Daily Office:


Matins: At the risk of sounding impetuous: my response to the Times‘s account of Archbishop Dolan’s first news conference is a happy smile. His way of reminding reporters that the Church’s position on same-sex marriage is “clear” suggests that he doesn’t care what it is.

Lauds: Go ahead, it’s Thursday: kill the morning by feasting your eyes on jacket art at the Book Cover Archive. (via Arts Journal)

Prime: A touch of White Mischief for the weekend: Lady Idina Sackville, subject of a forthcoming biography by one of her great-granddaughters: The Bolter.

Tierce: The nation’s second-largest mall operator, General Growth Properties, has filed for bankruptcy. As usual, the culprit was good-times leverage that opened up an abyss.

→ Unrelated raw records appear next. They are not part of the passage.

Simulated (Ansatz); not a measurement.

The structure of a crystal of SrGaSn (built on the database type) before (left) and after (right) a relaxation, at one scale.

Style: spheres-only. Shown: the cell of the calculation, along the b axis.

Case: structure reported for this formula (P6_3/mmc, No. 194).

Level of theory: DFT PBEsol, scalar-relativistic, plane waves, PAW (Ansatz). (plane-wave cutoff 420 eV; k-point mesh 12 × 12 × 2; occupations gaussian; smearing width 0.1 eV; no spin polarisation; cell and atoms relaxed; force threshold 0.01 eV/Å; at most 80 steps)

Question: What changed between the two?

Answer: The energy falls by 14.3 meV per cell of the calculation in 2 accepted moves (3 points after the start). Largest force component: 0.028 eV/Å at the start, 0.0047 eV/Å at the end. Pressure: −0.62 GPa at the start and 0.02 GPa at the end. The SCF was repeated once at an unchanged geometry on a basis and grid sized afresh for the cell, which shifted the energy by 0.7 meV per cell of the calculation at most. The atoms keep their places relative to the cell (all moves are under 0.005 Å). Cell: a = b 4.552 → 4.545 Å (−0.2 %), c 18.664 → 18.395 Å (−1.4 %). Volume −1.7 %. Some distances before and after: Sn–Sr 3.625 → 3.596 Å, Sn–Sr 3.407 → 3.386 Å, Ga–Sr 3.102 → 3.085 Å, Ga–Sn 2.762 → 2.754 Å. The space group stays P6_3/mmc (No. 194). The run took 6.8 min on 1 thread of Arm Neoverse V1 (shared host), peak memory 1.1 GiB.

Sext: Pesky rodents driving you crazy? Do what the Spokane Parks and Recreation Department plans to do: blow the varmints to kingdom come by igniting a “calibrated mixture of oxygen and propane” in their burrows. It’s “humane,” they say. Watch for yourself!

Nones: It’s very difficult not to have problems with the religion called “Islam” after the remarks of a Shiite madrasa leader in Kabul, commenting on protests by Afghan women against a repressive new “home life” law.

Vespers: Patrick Kurp reflects on the difference between a public library and a university library.

Compline: How George Snyder, one of the most inquisitively literate men I know, manages to get from day to day on Planet Arrakis in Los Angeles is quite beyond me. But he does; and, as Irene Dunne put it, “he’s pretty cute about it, too.”

Bon weekend à tous!


§ Matins. He is certainly a vernacular archbishop. His initial response to a question about declining church attendance: “That’s a bigee.” Back to same-sex marriage:

You can bet I would be active and present and, I hope, articulate in this particular position. Being still very new, my first day on the job, I would be eager to sit down with trusted advisers within this archdiocese, like Bishop Sullivan, and say: Tell me what we’ve done in the past. Tell me what’s worked. Tell me what’s been the most effective way to communicate the sentiments of the church on these controversial moral issues, and this isn’t the only one. So I’d be the kind of guy that would probably trust what has been done and try to work those through those channels. I wouldn’t be hesitant to talk about that in the future. I am, if you don’t mind me saying it, confessing it, a little bit hesitant to talk about it today, not only because I’m new but given the timeliness of the moment, it might not be too appropriate to get into the particularities of some of these controversial issues…. I hope I can be more forthcoming in the future.

See what I mean?

§ Lauds. Do me a favor: pick your favorite one (however far you get into the archive of over a thousand images) and post its URL in the comments below.

§ Prime.A Victorian term for a very un-Victorian life. A wife of Bath, she mounted a mirror over her bed, “So I could see all the different positions.” A curious idea, when you think about it, but thinking probably wasn’t encouraged to come up in Lady I’s Kenyan pavillon.

I expect that she would have known that she was not an “African Queen,” but I quibble.

§ Tierce. Chalk up another name on the list of companies that would be doing well enough if they had not tried to do fantastically well — emphasis on the adverb.

What began as a crisis in residential real estate has since seeped into the commercial real estate market, as landlords of retail and office space face rising numbers of vacancies. Analysts expect many of these companies to struggle as the recession forces steep cuts in consumer spending and employment rolls.

Few analysts dispute the quality of General Growth’s malls, which include the Ala Moana Center in Honolulu, Water Tower Place in Chicago and the Grand Canal Shoppes at the Venetian in Las Vegas. But its undoing was the mounting pile of short-term mortgages the operator used to expand. That financing strategy was devised by its longtime chief financial officer, Bernard Freibaum, who was dismissed last October.

Among GGP’s unsecured creditors listed in the story is troubled Borders Group, the bookstore chain.

§ Sext. But wait! SPRD neglected to check with Spokanimal, the local Humane Society Chapter.

“You’re kidding,” Director Gail Mackie said when she learned the news. “That borders on cruelty.”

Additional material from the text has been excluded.